There is a very common way to lose a deal you might have won had you avoided the tendency to talk about yourself, your company, your clients, and your solution. We call this the legacy approach. In Elite Sales Strategies: A Guide to Being One-Up, Creating Value, and Becoming Truly Consultative, you will find an exercise that has you walking into your client’s conference and spending 20 minutes with them without mentioning your company, your clients, your solution, or any question to elicit their pain point or hot button. One mention of the banned topics, and your client will feel you have wasted their time.
This does not mean you aren’t ever allowed to pitch the client. That time will come. But in the first meeting, being self-oriented and pitching the client to buy from you, will prove you are transactional and lower your probability of winning the client’s relationship and their business.
The right time to pitch your client is the end of your sales conversations, only once you have created the value your contacts need to address the rare decision they are facing. Your clients must get their strategic decision right on the first attempt and feel certain you will help them secure the related outcomes.
Your contacts are concerned about making a decision. Your champion is looking for a salesperson who is an expert. They do not have time for a peddler who lacks the empathy to understand the consequences of making a poor decision. They need someone with the authority and experience to know that a bad decision harms their company. Only an expert can help them attain the better results they need.
What can you do in meetings with decision-makers and their stakeholders to prove yourself? How can you demonstrate that you have the experience and insight to lead them to the outcomes they need?
How Clients Decide in High-Stakes Sales
Your clients are facing a decision they have not made in years—or perhaps they have never made this type of decision. Their results are not acceptable, and your contacts are under tremendous pressure to turn things around quickly. The problem is that they do not fully understand the problem they are trying to solve. The business landscape is different, their industry has changed, and it is difficult to tell the available options apart. This is a high-stakes decision, and your contacts know that they are missing critical information, but they do not know how to get it.
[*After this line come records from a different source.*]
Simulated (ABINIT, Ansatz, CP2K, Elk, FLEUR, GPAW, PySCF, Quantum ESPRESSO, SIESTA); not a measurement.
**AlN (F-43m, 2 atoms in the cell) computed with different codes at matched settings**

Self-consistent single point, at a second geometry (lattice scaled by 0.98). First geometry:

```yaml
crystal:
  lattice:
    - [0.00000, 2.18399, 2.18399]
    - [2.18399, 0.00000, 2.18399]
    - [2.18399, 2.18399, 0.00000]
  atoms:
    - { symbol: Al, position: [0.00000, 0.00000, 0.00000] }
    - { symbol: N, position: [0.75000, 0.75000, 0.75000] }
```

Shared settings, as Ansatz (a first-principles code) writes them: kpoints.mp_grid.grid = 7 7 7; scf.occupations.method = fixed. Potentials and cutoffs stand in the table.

Imagine they meet with a salesperson using an old and antiquated approach. The presentation is familiar, down to the slides that show their big-name clients and company org chart. This salesperson pitches their solution, but there is no discussion of the client’s particular problem. This leaves the contact feeling uncertain. They spent an hour in this meeting, but learned only about the salesperson’s company and products. They didn’t learn anything valuable about their situation.
Now imagine another salesperson comes in and spends time asking questions and sharing well-sourced data and insights about the client’s industry. This information resonates with them. Instead of learning about this salesperson’s solution, the salesperson explains the major challenges and opportunities the contact is experiencing. This helps the client better understand the root cause of their difficulties. This salesperson knows things the client doesn’t know, but needs to in order to make an informed decision. There’s no pitch in this first meeting, but the client is eager to meet with this salesperson again to learn more. This person could be the strategic partner they have been looking for. They’re more consultant than salesperson, and they seem to understand this decision even better than the client organization.
From the perspective of the client, the second salesperson offers key advantages. (The first salesperson was likely forgotten long before the second scheduled a second meeting.) Here are a few things you can do to create this level of effectiveness for yourself:
- Use information disparity. The second salesperson leverages information disparity. This is another way of saying they know something important their client doesn’t, and they are able to share these insights to ensure the client succeeds. I recommend using an executive briefing in a first meeting to walk prospective clients through the key trends, opportunities, and challenges in their industry. This elevates you to the level of expert, and it helps to support a conversation that can help you learn more about the client. As you talk, the client will learn from you as well.
- Cultivate relationships. As more stakeholders pile into conference rooms, you need to develop relationships. This is less about rapport, especially when there are a dozen contacts, each with their own desired outcomes. If you are paying attention and asking questions, you should have no problem identifying what we call the centers of gravity. These are the contacts who have a greater share of the decision. Focus on them and their needs. Put them at the center of your relationship with the client organization.
- Outperform competitors in strategic sales contests. Winning a deal is a contest. When you sign in, look for your competitors’ names on the clipboard. Just because you don’t often run into your rivals, doesn’t mean they are not set on winning the same deal. You must distinguish yourself from your competitors. Every sales force has a couple of highly effective sales reps that win the large deals. Know who they are so you can try to determine what they are doing right—and how to beat them.
- Pitch effectively. The longer you create value, and the more you understand what your client wants and needs, the better. Pitching at the end gives you time to tailor your message to your client. No matter how good your pitch is, if it doesn’t provide what your prospective client needs, you are likely to fail. By the time you ask your client for their business, both you and they should feel confident that you can deliver what they need as they make a significant change. What is most important in that pitch is how you will ensure the strategic outcome the client is seeking.